This server doesn't publish a one-line install command. Follow the setup in the source repository.

Summary

A secure, constraint-based macOS OS-level automation MCP server for AI assistants.

README.md

macos-sys-assist

A focused macOS automation MCP server for reliable input simulation, window management, and window-specific screenshots — the three things AppleScript and bash do poorly.

![Python 3.11+](https://python.org) ![License: MIT](LICENSE) ![MCP Compatible](https://modelcontextprotocol.io)

---

What Is This?

macos-sys-assist is a Python-based MCP server that fills the gaps where bash + Chrome DevTools fall short. It uses pyobjc (native macOS APIs) and Core Graphics for low-level input simulation — more reliable than AppleScript's keystroke.

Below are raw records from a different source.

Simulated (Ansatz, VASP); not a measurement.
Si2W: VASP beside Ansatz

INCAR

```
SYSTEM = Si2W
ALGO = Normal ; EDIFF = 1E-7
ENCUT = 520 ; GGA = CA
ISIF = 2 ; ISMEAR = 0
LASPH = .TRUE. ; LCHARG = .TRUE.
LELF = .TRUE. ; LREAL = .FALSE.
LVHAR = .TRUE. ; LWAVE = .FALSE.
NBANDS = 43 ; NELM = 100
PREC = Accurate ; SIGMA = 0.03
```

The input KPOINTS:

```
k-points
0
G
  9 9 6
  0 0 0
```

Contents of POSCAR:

What It Does That bash/CDP Can't

| Capability | Why Not bash/CDP | |---|---| | Core Graphics click/type/key | AppleScript keystroke misses keys or fails silently. This uses CGEventPost — the same API macOS uses internally. | | Window-specific screenshots | bash screencapture captures the full screen; cropping is tedious. This captures just the window you want. | | Precise window geometry | osascript returns position inconsistently. This uses the Accessibility API for accurate pixel-level data. | | Multi-app window layouts | Arrange 3+ apps at specific positions in one command. bash needs multiple chained osascript calls. |

What It Does NOT Do (Use bash Instead)

| Tool | Why Use bash | |---|---| | Finding files | find / mdfind are simpler | | Reading files | cat / python3 -c | | Opening files | open command | | App queries | osascript -e 'tell app "System Events"...' | | Clipboard | pbpaste / pbcopy | | Screen resolution | system_profiler SPDisplaysDataType |

---

Quick Start

Installation

git clone https://github.com/YOUR_USERNAME/macos-sys-assist.git
cd macos-sys-assist
./setup.sh

Grant Permissions

  1. Accessibility — System Settings → Privacy & Security → Accessibility → Add Terminal/Python
  2. Screen Recording (for screenshots) — System Settings → Privacy & Security → Screen Recording → Add Terminal/Python

Configure Apps

Edit allowed_apps.json to control which apps can be automated.

---

Usage

Standalone Mode

./run.sh

OpenCode Integration

Add to opencode.jsonc:

"mcp": {
  "macos-sys-assist": {
    "type": "local",
    "command": ["/path/to/macos-sys-assist/run.sh"],
    "enabled": true
  }
}

Direct Python Usage (via bash)

.venv/bin/python3 -c "
import sys
sys.path.insert(0, '.')
from macos.input import InputSimulator
InputSimulator().click_at(100, 200, 'left')
"

---

Tool Reference

Input Simulation (Core Graphics)

| Tool | Description | Security | |------|-------------|----------| | click_at(x, y, button, double) | Click at screen coordinates | ⚠️ Confirmation | | type_string(text) | Type text character by character | ⚠️ Confirmation, max 500 chars | | press_key(combination) | Press key combo (e.g., cmd+tab) | ⚠️ Blocked combos enforced |

More reliable than AppleScript — uses CGEventPost instead of keystroke.

Window Management

| Tool | Description | Security | |------|-------------|----------| | move_window(x, y) | Move active window to coords | ⚠️ Confirmation | | resize_window(width, height) | Resize active window | ⚠️ Confirmation | | get_window_geometry(pid) | Get window position/size (Accurate) | Read-only |

Uses Accessibility API for pixel-level accuracy. More reliable than osascript.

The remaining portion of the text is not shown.